Click on this link to upload my reflection on Upintheair Theatre’s Inside the Seed

Part of the actors’ talkback sesssion last night revealed something interesting I noticed in Tara Goldstein’s 2001 Hong Kong, Canada ethnodrama. In both cases, the characters in the play need to respond to what other people on stage want from them. Wendy wants a second family to substitute for the “astronaut family” that live in Hong Kong – that one-child policy of the recently (as of 2001) reunited special administrative region of mainland China already taking its toll on what members of the family get to stay together. She needs Joshua to step up and be more of her man, rather than the mensch he is for his own family. Joshua wants controversial content for the flailing school newspaper, and pushes others into risky situations so that he can add another achievement to his resume, but he is not the villain, just a guy, Wendy claims, who starts asking questions. Sarah, the Veronica to Wendy’s Betty, wants things seemingly out of reach, and a telling cutaway scene where she refuses to ask Carol for help with calculus says a lot more about her than her snooty written responses, angry petitioning or unsubtle seduction of Joshua. And most tellingly of these characters is Carol’s silent gestures as Ms Diamond takes charge of the English only policy inquiry.

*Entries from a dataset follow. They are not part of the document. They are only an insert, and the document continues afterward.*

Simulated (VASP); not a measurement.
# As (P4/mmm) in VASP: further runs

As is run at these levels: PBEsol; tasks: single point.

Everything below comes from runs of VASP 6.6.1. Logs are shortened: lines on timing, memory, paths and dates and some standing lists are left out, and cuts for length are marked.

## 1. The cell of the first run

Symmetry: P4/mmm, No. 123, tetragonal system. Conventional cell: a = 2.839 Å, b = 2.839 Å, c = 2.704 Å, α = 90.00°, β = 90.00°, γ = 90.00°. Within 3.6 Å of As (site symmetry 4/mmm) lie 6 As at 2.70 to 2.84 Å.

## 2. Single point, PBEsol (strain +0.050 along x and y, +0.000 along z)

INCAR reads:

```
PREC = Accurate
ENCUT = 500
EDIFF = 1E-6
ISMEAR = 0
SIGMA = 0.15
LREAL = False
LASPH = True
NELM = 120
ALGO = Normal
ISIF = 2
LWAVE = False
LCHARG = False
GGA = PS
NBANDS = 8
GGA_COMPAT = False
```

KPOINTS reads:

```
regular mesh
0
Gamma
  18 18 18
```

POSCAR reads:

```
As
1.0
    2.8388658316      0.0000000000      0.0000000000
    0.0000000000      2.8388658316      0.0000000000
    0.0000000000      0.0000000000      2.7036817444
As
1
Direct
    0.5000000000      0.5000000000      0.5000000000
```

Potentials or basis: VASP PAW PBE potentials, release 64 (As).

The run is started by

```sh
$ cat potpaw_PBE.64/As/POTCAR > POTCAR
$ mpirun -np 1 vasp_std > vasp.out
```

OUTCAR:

Lastly, an update on the progress of Et Tu… which could easily become a three-part dialogue based on interviews I intend to conduct, asking other people to share the first time they saw Julius Caesar. The two participants I have in mind will hopefully shed some cultural light on the “old” English play, especially as one of them studied it first in another language. While I haven’t yet started to compile my data, there are already scenes emerging in my mind, starting with Cassius’ line “How many ages hence shall this our lofty scene be acted over…” with actors taking the role of research participants, bathing their hands in Caesar’s blood. There are no coincidences in my program of study anymore, and this week I am reading about Bourdieu’s field theory, and the violence implied between habitus and doxa. I have already gathered accounts of the innate fascination with blood and death in young children, and while my personal experience with the “Et tu, Brute” scene in an intermediate classroom sparked my interest in this autoethnodrama, I see this episode now as a small scene, a touchstone really, for a much more engaging investigation of how people react to a play not often performed. Much of these thought are spurred on by reading Chapter 4 of Saldaña’s Ethnotheatre coursework, and I now cannot wait to get back in the classroom, see what shape the research project will take. If I can work in current research into the Simulated Environment for Theatre (SET) project, my three-hander play will grow into a cast of dozens of players, both actual and virtual!

Simulated Environment for Theatre (SET) stages the murder of Julius Caesar

Class discussion on the play Hong Kong Canada was not as playful as I had hoped. Even in Ethnotheatre textbook, whenever the author includes scenes, or even entire dialogues, it just feels like we should be getting up on our feet, performing. Our resident monologuist has plenty to say on any topic, but why is it always only her that gets to be in the spotlight? Reading ahead to prepare for my presentation later this month, I am excited that Anton Chekhov gets mentioned. Hmmm… wonder how we are going to embody his text?